Since "global communism" actually was defeated, and the USSR actually did collapse, and Reagan actually was in office during that time, that idea is nowhere near the same league of lies and/or delusions that are the hallmark of historical revisionism.
It is, however, a gross insult to everyone else who did so much more than Reagan, including risking their own lives, to bring down communism and the USSR.
 
Leckie is quite correct - whenever we come upon a significant archaeological site or region and begin to dig, no matter how early the site is, more often than not there is evidence of warfare. The evidence may not necessarily be as direct as weapons and spearheads, either; one of the most telling indications of hostilities between two tribes or groups of people is if the two are in close enough proximity to make contact probable, yet there is a "no-man's land", an area between the two where no evidence of settlement can be found, and for good reason - that's where the hostile confrontations happened most often. But there was always conflict - if not between two or more tribes, then internecine. It's interesting to note that whenever a civilization developed the written word, the thing that was invariably written about first and most often was not their religion, or their "understanding of the balance of nature", but warfare - boasts of victory and conquest.

Hi Joshua Korosi,

Just to say that I liked your Cult Archaeology thread, too! There is indeed a huge amount of Woo of the Ancient World. I'm a Near Eastern archaeologist myself, and the place is a minefield of Goddess worshippers and aliens... If I can lend a hand with any debunkingness, let me know, if you like...

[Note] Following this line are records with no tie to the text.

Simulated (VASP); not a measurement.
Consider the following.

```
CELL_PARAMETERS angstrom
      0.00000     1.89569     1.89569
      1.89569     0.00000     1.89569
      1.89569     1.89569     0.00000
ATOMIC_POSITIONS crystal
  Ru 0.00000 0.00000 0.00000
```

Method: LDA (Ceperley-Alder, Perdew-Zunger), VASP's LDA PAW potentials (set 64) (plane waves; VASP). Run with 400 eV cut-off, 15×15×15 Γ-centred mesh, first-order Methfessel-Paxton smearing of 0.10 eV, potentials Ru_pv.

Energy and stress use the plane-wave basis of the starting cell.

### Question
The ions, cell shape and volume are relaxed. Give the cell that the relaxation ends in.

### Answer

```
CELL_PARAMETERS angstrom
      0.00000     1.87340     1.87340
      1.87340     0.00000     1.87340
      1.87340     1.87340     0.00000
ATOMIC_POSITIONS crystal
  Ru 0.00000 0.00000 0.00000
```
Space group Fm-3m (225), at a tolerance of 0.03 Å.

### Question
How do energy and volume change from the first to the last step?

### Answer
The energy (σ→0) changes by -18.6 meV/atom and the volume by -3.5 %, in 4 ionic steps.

Can I take a tiny issue with what you wrote above, though? Firstly, it might be helpful to distinguish between warfare and interpersonal violence. For many Neolithic (i.e. agricultural) cultures of the ancient near east, there is often little unambiguous evidence for warfare - organised political violence. There's quite a bit for people hitting each other quite hard in the head, though.

Also, the very first writing in the Near East (from the site of Uruk) is not even about victories or warfare. The earliest texts say things like: "10 sheep. 5 units of barley." They're accounting tallies: extremely unromantic. We owe a huge slice of civilisation to... accountants.

But your point remains, that the first thing they started writing down weren't eco-friendly Nobel Savage lifestyle tips.